Thailand’s Robinson Department Store PCL said on Tuesday it aimed to invest about 16.8 billion baht ($ 479 million) over the next five years on opening new stores in a move to boost average sales growth by 5-7 percent a year.
Speaking at a news conference, President Alan Thomson said Robinson, majority-owned by Thailand’s largest retail conglomerate Central Group, planned to boost the number of stores to 56 by 2020 from 42 now, pinning its hopes on government economic stimulus measures stoking a pickup in the country’s now-depressed consumer spending.
Growth at that pace would be equivalent to an average of 2.8 new stores a year. But Robinson’s rate of expansion has slowed recently, dropping to two new stores this year, versus four in 2015 and five two years earlier, a deceleration that reflects Thailand’s current economic weakness, Thomson said.
This year, the company will spend 1.6 billion baht on opening two branches. It’s aiming for sales growth of 7 percent from 2015’s 25 billion baht, and expects sales to reach 35 billion baht by 2020, Thomson said.
He also said Robinson planned to spend 2.5 billion baht to renovate 20 existing stores in an effort to respond to changing retail patterns and attract more customers despite the spread of online shopping.

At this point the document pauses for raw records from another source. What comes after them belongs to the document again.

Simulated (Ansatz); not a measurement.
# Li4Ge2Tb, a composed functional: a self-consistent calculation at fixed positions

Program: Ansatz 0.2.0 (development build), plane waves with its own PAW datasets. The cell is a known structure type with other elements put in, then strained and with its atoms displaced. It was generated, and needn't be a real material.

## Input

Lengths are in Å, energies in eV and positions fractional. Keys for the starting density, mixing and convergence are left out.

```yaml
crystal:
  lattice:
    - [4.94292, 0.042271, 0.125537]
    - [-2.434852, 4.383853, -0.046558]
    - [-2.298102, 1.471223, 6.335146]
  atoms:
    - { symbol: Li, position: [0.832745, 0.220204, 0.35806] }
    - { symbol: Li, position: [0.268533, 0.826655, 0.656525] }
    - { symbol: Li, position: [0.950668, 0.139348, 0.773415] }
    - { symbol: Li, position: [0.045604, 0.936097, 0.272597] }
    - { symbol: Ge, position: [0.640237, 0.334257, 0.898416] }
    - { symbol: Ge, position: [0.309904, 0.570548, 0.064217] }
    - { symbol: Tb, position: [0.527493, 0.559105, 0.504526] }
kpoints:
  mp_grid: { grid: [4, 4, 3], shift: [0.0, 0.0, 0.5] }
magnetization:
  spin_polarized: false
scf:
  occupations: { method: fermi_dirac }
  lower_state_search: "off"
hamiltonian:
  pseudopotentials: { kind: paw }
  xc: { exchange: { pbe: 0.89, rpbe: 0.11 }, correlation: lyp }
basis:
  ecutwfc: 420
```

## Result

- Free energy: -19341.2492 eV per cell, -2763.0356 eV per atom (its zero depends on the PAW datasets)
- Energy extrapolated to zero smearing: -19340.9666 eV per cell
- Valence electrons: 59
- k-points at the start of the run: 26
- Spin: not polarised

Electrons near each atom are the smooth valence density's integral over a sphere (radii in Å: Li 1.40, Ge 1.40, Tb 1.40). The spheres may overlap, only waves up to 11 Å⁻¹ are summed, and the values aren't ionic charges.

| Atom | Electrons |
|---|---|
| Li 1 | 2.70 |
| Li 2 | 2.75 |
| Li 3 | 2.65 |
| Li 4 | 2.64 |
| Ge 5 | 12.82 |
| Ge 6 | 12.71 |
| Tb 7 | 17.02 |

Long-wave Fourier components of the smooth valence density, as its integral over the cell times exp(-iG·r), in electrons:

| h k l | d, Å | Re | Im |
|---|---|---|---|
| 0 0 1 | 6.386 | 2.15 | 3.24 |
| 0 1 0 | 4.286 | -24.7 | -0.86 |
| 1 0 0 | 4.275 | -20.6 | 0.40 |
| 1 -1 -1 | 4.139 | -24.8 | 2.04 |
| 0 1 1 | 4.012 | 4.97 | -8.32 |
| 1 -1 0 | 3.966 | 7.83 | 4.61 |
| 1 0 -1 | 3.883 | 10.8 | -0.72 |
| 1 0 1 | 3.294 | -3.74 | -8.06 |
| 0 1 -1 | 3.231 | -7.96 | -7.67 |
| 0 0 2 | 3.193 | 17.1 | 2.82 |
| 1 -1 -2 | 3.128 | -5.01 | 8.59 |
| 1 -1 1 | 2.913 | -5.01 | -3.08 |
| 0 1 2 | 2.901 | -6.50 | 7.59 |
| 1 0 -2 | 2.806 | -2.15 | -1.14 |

Robinson also operates two stores in Vietnam, and aims to double that by 2020, Thomson said. “We are trying to identify challenges before we expand in Vietnam,” he said, adding the company would likely invest more in Vietnam next year after a pause in 2016.
After being hit in recent years by weak spending in the slowing economy, like other Thai retailers, Robinson has seen signs of improvement in demand, thanks to the government’s stimulus measures, Thomson said.
The company’s same-store sales rose 3.1 percent in the fourth quarter of 2015, versus a drop of 2.1 percent for the full year, according to company data.